The US already faced daunting fiscal challenges (admittedly smaller than those confronting most European and Asian countries). At some point reality will bite hard and politicians will discover that they simply cannot go on funding two wars, cutting taxes, creating vast new government health and pension programmes and doing the other essential things that the Federal Government does - all those bridges and roads and light-rail systems in parts of the country with closely fought congressional districts.
As some observers have noted, the bailout plan may simply have shifted the locus of the next financial crisis from the private to the public sector. This fiscal challenge is not just economic, but also geopolitical in nature. More government debt increases America's dependence on the financial interest of strangers; and not just any foreigners, but countries that hardly count as America's friends, such as China and Russia.
All this, and we almost certainly haven't even seen the worst of economic times yet.
For the past six months there's been a rather pointless debate in the US about whether the country is or is not in a “technical” recession, whatever that is. What is certain is that unemployment has risen and real incomes have declined, but now it seems that things are getting much worse. Yesterday - in one day - economic reports said that durable goods orders, everything from aeroplanes to television sets, dropped by more last month than in any month in almost two years; that jobless claims rose to their highest level since September 11, 2001; and that new home sales fell to their lowest in 17 years.
The US is now indisputably entering the darkest phase of a period that will not only produce real hardship, but could send further shocks through financial markets and cause deeper fiscal damage.
Then there is energy policy. Weaning America off its oil addiction might actually need to be a policy rather than a slogan in the next four years; but that will place new burdens on the budget and require sacrifices difficult to make in good times, let alone in economically distressed ones.
Compared with all this, foreign policy looks like a doddle.
The next president has only to complete the process of transition in Iraq, win the war in Afghanistan, face down a resurgent Russia, continue to keep its foot on the throat of stateless Islamist terrorism, stop Iran from going nuclear and figure out what to do about the challenge from China - the most serious threat to US global hegemony since America became top nation.
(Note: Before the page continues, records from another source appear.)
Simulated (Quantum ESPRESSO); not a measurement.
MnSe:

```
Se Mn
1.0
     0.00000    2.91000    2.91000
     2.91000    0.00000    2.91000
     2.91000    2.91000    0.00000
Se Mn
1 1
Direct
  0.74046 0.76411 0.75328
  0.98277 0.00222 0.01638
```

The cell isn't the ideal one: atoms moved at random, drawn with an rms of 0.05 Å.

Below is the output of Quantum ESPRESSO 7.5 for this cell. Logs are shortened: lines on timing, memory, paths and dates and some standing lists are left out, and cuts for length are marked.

Oh, and I didn't mention Pakistan. Conversations this week with advisers to both campaigns suggest that both now see Pakistan - especially after last week's terrorist attack in Islamabad - as perhaps the most intractable and serious challenge of all in the next few years: they candidly admit that no one has much of a clue what to do about it.
You don't have to loathe President Bush to acknowledge that America's capabilities and standing in the world are seriously diminished at a time when its tasks are larger and more complex than they have been in decades. With its economic wherewithal now further impaired, the prospects for real success anywhere in the next four years look constrained.
Yet all this might be too gloomy a prognosis. Previous periods of apparently existential crisis in the US have certainly produced one-term disasters: James Buchanan in 1857, Herbert Hoover in 1929, Jimmy Carter in 1977 spring unpleasantly to mind. But the genius of America is that apocalyptic challenges have also, in time, produced the men to match them: Abraham Lincoln in 1861, Franklin Roosevelt in 1933, Ronald Reagan in 1981.
So perhaps, rather than simply assuring us that the man who wins in November is a sure loser, history suggests an unsettlingly binary possibility. Either the next president is destined for the cruel obscurity of one-term failure. Or he is set to join the pantheon.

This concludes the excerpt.